“I cannot tell a lie. I cut down the cherry tree,” is a lie. That anecdote was fictionalized by Mason Locke Weems, who wrote a best-selling biography of Washington shortly after the former president’s death. It makes for a good story, though, and I suppose it could be true, especially given Washington’s propensity for being forthright and honorable and all those good things we expect from the father of our country. I’m sure that’s what Mr. Weems had in mind as he got a little carried away with memorializing the great man. I know it’s a lie, though, because I saw it disputed on Wikipedia and I also just finished Ron Chernow’s huge Washington biography. I even know that he had only one tooth in his mouth for his inauguration and that he spoke very little because he feared spitting out his ivory—not wood—dentures. I suspect he didn’t laugh very much for the same reason. And if dentures keep a president from saying too many stupid things, perhaps we should wish only one tooth for them all.
I realize I’m an anomaly, but as we’re all weird in some ways, I’ll confess my oddity. I’m a presidential trivia fan. This year, I committed to reading a biography of every American president, but as it’s February already and I’ve only finished one book, I think that resolution will have to span a few years if not a decade. I seriously doubt that I’ll find a biography of Chester Arthur or Millard Fillmore anyway, but you never know. They might be more inspiring than I suspect.
My family enables my passion, or peculiarity, by picking up interesting presidential-themed books as they crop up. Some people collect salt and pepper shakers. I collect presidents.

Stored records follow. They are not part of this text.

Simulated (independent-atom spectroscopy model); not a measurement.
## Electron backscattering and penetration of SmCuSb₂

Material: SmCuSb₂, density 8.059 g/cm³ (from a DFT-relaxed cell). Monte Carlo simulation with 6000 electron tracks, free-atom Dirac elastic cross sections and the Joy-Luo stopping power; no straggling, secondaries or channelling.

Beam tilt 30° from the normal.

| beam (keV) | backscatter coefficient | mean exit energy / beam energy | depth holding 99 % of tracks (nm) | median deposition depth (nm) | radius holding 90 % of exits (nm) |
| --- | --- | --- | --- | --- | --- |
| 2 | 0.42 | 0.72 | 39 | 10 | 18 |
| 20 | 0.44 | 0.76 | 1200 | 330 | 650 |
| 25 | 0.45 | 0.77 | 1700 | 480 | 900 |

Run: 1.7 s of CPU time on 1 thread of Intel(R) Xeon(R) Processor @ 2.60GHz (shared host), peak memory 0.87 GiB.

One of my favorites is Dead Presidents, a book I became so engrossed in that I just about missed my flight from Reagan International once. It turns out I was also in the wrong terminal which further complicated the matter. Take my word for it. The book is a whole lot more intriguing than its title. Who wouldn’t want to know that Grant’s Tomb in NYC is the second largest mausoleum in the Western Hemisphere and is the centerpiece for one of the most repeated corny presidential jokes ever–“Who’s buried in Grant’s tomb?” I really don’t want to know how many people might struggle with that one.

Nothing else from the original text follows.